From the 18th of May, 2010.
MJ: [W]ould it be okay if I said you use open source because you think it’s cool? I actually don’t know why you do at all. You should tell me sometime.
SD: It is cool. However, not in the high school meaning of cool.
MJ: In what way?
SD: Well, you run Ubuntu right?
MJ: Yes.
SD: Well, take any program you think is cool/useful/fun, [and] if you go to the terminal and type apt-get source program_name in a few seconds/minutes you will have the source of that program. All the cool exciting stuff it does is right there for you to play with, break, fix, improve. Think about the hours and hours of work that has gone into something like Firefox. Instead of jealously guarding the product of all that work, [the] people who make it have just given it to everyone. And not just part of it, but all of it.
MJ: And that is pretty cool.
SD: Something like that. I haven’t had Windows on my personal computer for four years or so. I’m not sure I could go back to a system that’s default was to hide things from me and keep things secret. If I find a good piece of free software for GNU/Linux, I can tell Will or someone else about it and not worry about breaking the law just for giving them a copy.
MJ: What is it the FSF says? The ability to distribute what we use?
SD: Redistribute. Redistribution is one of the “four freedoms” that the FSF talks about. Interestingly, I’ve increasingly found Freedom 0, the ability to run the program for any purpose, to be really important
MJ: Does it come up a lot?
SD: Since so often now, you buy software or other media and find that it is locked down such that it is illegal to run it on a different computer or device. This comes up not just software, but music and other media. People who buy music with DRM from the itunes store. The idea that somebody would want to buy something that can only be used on X numbers of computers and devices made by one company is astounding.
MJ: [Could it be] price [or] availability issues?
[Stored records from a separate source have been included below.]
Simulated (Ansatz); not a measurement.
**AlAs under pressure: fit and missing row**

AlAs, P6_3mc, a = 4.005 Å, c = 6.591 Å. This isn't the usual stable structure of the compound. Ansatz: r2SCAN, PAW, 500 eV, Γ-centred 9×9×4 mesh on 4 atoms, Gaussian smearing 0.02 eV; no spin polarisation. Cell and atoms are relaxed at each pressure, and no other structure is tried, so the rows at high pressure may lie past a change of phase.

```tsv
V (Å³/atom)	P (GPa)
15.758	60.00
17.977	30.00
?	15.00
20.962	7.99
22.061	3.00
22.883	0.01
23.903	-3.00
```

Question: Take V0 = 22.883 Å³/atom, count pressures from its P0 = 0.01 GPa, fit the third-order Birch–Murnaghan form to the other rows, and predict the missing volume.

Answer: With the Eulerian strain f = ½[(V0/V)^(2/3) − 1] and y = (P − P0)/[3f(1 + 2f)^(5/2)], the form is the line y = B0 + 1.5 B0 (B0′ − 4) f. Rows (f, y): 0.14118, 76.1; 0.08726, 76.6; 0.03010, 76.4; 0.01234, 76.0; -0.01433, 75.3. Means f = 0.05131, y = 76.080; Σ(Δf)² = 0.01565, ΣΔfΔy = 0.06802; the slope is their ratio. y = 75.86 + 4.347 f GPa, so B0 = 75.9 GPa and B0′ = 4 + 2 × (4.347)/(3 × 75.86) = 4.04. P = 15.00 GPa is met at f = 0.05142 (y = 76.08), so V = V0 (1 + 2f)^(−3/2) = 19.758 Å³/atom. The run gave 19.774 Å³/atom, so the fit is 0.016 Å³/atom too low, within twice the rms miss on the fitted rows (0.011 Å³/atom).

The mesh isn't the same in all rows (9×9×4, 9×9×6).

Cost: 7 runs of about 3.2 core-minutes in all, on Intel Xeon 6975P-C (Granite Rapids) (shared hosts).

SD: Perhaps. Although, I just bought a DRM free copy of this Muse song from the Ubuntu Music Store, so that problem may be gone soon. [The Ubuntu Music Store]’s pretty good and has a decent selection. It is hard to say whether Apple is really being earnest in it’s “we want DRM free, but the labels won’t let us” message. I tend not to try to figure out what companies who are built around secrets are thinking. I mean, it is really easy to get around the DRM of itunes. The problem is, just because I can, doesn’t mean I want to break the law just to get access to something I own. I am still trying to figure out where I stand on certain edge issues such as online services
MJ: Explain?
SD: Well, so when you have software on your computer, it is more or less “your computing” that you are doing, but it is unclear what the boundaries of software freedom are when you are talking about web services because I am explicitly doing my computing on somebody else computer.
MJ: So the question is whether you can force a particular user philosophy on someone else’s computer or if it’s even ethical/legal to use certain things on systems not designed for them or stuff more like facebook, in the sense that they are laying down ownership of data?
SD: See, this is why I am still trying to figure out where I stand. There are a bunch of issues that get tied up together. There is the issue of (1) the software that you are using when you use the web service (i.e., you can’t download facebooks code.), but there is also the issue of (2) why I am handing over my data to some third party.